Input imagery and feature space

Imagery selection and pre-processing

All imagery used, aside from elevation data, was taken from within the GEE repository82. To increase the probability of finding a cloud free pixel across all areas (for surface reflectance imagery), all available imagery from October 2018 to September 2019 for each product within the repository was considered.

Ground Range Detected (GRD) Sentinel-1 (S1) C-band SAR imagery was acquired at a 10 × 10 m pixel size, in Interferometric Wide swath (IW) mode, on the descending pass. Images were ground- range detected and log scaled (σ0dB) upon acquisition, in the VH (vertical transmit, horizontal receive) and VV (vertical transmit, vertical receive) polarisation. The VH to VV ratio was also calculated, as this has provided additional power when monitoring vegetation structure and vegetation and soil moisture in other studies83,84. C-band backscatter values were transformed to σ0 prior to ratio calculation. S1 images were resampled (nearest neighbour) to match the final feature space spatial resolution for use alongside either S2 or L8 data (20 or 30 m) and a per pixel mean calculated across the image collection for the time period considered.

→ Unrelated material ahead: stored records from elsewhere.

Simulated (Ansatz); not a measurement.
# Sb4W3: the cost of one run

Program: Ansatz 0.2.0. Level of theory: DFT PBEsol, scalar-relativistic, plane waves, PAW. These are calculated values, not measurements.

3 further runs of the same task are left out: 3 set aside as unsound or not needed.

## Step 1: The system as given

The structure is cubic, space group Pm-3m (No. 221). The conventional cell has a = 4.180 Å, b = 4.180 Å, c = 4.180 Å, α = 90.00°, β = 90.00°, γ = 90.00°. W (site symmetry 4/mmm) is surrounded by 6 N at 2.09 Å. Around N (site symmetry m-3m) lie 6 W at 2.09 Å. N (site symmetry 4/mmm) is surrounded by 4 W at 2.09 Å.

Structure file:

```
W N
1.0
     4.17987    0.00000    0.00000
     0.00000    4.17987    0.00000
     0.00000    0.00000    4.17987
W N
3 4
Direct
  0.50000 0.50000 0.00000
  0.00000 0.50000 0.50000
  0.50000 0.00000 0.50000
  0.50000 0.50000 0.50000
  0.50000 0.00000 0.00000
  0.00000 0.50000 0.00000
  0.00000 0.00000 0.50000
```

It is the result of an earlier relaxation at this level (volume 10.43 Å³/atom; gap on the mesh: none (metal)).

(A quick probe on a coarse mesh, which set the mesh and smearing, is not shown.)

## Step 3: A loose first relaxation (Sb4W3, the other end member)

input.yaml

The effectiveness of using Sentinel-2 (S2) or Landsat-8 (L8) surface reflectance imagery to identify Cerrado vegetation types was assessed separately at the study site. S2 Level-2A surface reflectance imagery was filtered to include only scenes with a cloud cover of < 70%. A cloud and dark pixel mask based on the S2 ESA Scene Classification85 was then applied, followed by a second masking procedure using a built-in cloud and shadow bit mask86. Similarly, L8 surface reflectance imagery was also acquired, filtered, and a cloud and shadow bit mask applied87. In addition to surface reflectance bands (Table 3), for all S2 and L8 scenes acquired across the study site area, several vegetation indices were calculated (NDVI, EVI2, SAVI, SWIR21, Table 3). These indices were chosen as they are a good proxy for vegetation productivity or woody vegetation coverage and have been successfully used in other studies to characterise Cerrado vegetation34,88,89,90. Where required, all bands and indices were resampled from their initial spatial resolution to a resolution of 20 m (S2) or 30 m (L8) and a per pixel median was calculated across the period considered. The final images were visually inspected for any remaining cloud presence.

Table 3 Input feature layers produced for the seven alternative classification feature spaces.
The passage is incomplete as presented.